Nature of roots of quadratic equations
Quadratic equations are degree two equations. When these are solved we get the solution in the form of two values of the variable in them. Solutions have many names, such as, roots, zeroes and value of the variable. The key is there are two values of the variable and they can be real and imaginary. In grade ten to grade twelve math students need to know both kind of solutions (roots). In this presentation I am focusing on real roots only.
There are three possibilities about the roots of the degree two equations. As the degree of these equations is two, they have two values of the variable contained in them, but that is not the case all the times.
Some times there are two roots which are distinct and unique, some of the times an equation has both the same roots and in other cases there is no solution to the equation. No solution to equation means there is no such a way to solve the equation to get real value (real roots) of the equation and there could be imaginary roots to these kinds of equations.
There is a method to tell the nature of roots of quadratic equations without solving the equation. This method involves finding the value of discriminant (D as symbol) for the quadratic equation.
The formula to find disciminant (D) is given below:
D = b² - 4ac
Where "D" stands for disciminant, "b" is the coefficient of the linear term, "a" is the coefficient of the quadratic term (term with square of the variable) and "c" is the constant term.
Disciminant is calculated using the above formula and the result is analyzed as given below:
1. When D > 0
In this case there are two distinct real roots of the equation.
2. When D = 0
In this case there are two equal roots for the equation.
3. When D < 0
In this case there are no real roots for the equation.
For example; consider we want to know the nature of roots of the quadratic equation, "3x² - 5x + 3 = 0"

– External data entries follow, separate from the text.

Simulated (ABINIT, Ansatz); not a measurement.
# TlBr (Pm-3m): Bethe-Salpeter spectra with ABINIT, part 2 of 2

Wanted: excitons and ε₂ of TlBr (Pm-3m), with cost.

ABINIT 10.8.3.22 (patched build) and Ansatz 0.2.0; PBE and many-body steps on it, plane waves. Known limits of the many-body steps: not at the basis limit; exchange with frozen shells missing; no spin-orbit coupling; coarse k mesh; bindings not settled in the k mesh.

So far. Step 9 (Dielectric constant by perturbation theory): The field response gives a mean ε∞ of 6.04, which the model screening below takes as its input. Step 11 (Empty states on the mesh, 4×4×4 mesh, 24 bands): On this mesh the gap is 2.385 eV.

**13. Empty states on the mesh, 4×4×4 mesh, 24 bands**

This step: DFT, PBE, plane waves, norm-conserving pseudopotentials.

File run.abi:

In this quadratic equation; a = 3, b = - 5 and c = 3. Use these values in the formula to find the discriminant for the given equation as shown below:
D = b² - 4ac
= (- 5)² - 4 (3) (3)
= 25 - 36
= - 11 < 0
Hence, D < 0 and the given equation have no real roots.
Finally, it can be said that the discriminant is the key to predict the nature of the quadratic equations. Once the value of discriminant is calculated using its formula nature of the roots of a quadratic equation can be predicted.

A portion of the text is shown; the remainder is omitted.